A partition is an allocation of storage for a table, backed by solid state drives (SSDs) and automatically replicated across multiple Availability Zones within an AWS Region.

DynamoDB Core Components

DynamoDB Components

tables
- A table is a collection of data
items
- An item is a group of attributes that is uniquely identifiable among all of the other items.
attributes
- Primary key to uniquely identify each item
- Each item can have its own distinct attributes.
- Secondary indexes to provide more querying flexibility.
DynamoDB Streams to capture data modification events in DynamoDB tables.

Primary Key

Two types of different kinds:

Partition key, composed of one attribute know as the partition key.
- hash(partition_key) determines the partition
- a table only one partition key
PartitionKey(hash attribute) and sort key(range attribute), aka composite primary key.
- hash(partition_key) determines the partition
- stored in sorted order by sort key value.

Secondary Indexes

Two types of different kinds:

Global secondary index – An index with a partition key and sort key that can be different from those on the table.
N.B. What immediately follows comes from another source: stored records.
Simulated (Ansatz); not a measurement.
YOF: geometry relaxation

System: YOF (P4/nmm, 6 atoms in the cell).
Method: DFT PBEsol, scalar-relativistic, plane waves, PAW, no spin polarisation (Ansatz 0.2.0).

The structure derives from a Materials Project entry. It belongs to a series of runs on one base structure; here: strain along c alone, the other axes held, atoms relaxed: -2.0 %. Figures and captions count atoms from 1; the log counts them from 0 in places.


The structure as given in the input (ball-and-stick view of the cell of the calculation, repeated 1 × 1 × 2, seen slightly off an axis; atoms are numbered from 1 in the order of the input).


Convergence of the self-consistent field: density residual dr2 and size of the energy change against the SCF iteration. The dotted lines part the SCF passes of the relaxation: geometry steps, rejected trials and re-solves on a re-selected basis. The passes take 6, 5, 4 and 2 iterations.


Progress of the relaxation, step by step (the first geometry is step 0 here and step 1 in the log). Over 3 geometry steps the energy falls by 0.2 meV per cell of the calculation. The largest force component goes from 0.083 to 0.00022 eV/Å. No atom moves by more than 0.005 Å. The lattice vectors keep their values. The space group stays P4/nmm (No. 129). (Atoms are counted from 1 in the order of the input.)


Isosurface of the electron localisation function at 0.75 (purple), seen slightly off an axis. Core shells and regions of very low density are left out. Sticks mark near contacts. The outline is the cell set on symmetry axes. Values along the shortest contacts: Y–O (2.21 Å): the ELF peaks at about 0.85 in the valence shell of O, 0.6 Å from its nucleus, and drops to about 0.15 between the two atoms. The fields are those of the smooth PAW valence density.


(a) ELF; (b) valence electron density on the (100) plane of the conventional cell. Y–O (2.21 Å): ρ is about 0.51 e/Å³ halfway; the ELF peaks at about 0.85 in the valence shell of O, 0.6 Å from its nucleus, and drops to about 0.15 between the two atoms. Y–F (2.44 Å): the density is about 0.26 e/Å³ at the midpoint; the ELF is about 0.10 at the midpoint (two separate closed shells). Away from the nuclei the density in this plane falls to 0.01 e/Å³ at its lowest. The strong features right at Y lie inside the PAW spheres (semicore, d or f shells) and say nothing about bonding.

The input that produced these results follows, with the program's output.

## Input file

只支持 Eventually consistent reads
Local secondary index – An index that has the same partition key as the table, but a different sort key.

Others

Introduction

Amazon DynamoDB 是一个非常重要的 NoSQL Database，它起源于 Amazon 的 Dynamo。目前在 Amazon 和 AWS 内部广泛使用，而且很多的 AWS Services 也是用到了 DynamoDB, 比如 AWS Lambda。 DynamoDB 通过牺牲功能性来换取了 fast and predictable performance at any scale。

DynamoDB is a fully managed cloud service
DynamoDB employs a multi-tenant architecture
DynamoDB achieves boundless scale for tables
DynamoDB provides predictable performance (service-side latency in the low single-digit ms range for 1 KB item)
DynamoDB is highly available
DynamoDB supports ﬂexible use cases

History

DynamoDB Timeline

支持 SQL interface 已经成为了一种共识，还多 NoSQL 都添加了 SQL 的支持
- DynamoDB PartiQL (2020)
- Cassandra CQL
- Aerospike AQL
- Couchbase SQL++
- MongoDB added SQL for their Atlas service in 2021

还有一篇2007年的论文《Dynamo: Amazon’s Highly Available Key-value Store》，介绍了 Dynamo 的设计和实现。（没看过）虽然名字有相似，而且都是 KV 数据库，但这是两个不同的东西。Dynamo 是个很难去运维的数据库。

SimpleDB

是 AWS 的第一个 Database-as-a-Service (DBaaS) 产品，但是它有一些限制：

tables had a small capacity in terms of storage (10GB) and of request throughput
unpredictable query and write latencies, which stemmed from the fact that all table attributes were indexed, and the index needed to be updated with every write.

DynamoDB 应运而生

Dynamo + SimpleDB = DynamoDB

DynamoDB 的设计目标是为了解决 SimpleDB 的限制，同时保留 Dynamo 的优点。

Architecture

A DynamoDB table is a collection of items, and each item is a collection of attributes.
Each item is uniquely identiﬁed by a primary key. The primary key schema contains
- a partition key or
- a partition and sort key (a composite primary key).
  
  The partition key’s value is always used as an input to an internal hash function. The output from the hash function and the sort key value (if present) determines where the item will be stored.

hash(partition key) + sort key => where the item will be stored

DynamoDB also supports secondary indexes to provide enhanced querying capability

Storage

The replication group uses Multi-Paxos for leader election and consensus. Any replica can trigger a round of the election. Once elected leader, a replica can maintain leadership as long as it periodically renews its leadership lease.

Storage Node and Log Node

Write-ahead log
B-tree stores the key-value data
log replicas only persist recent write-ahead log.

Storage Node Log Node

Microservices

DynamoDB Architecture

DynamoDB consists of tens of microservices.

metadata service. stores
- routing information about the tables
- indexes
- replication groups for keys for a given table or index.
request routing service - authorizing - authenticating - routing each request to the appropriate server.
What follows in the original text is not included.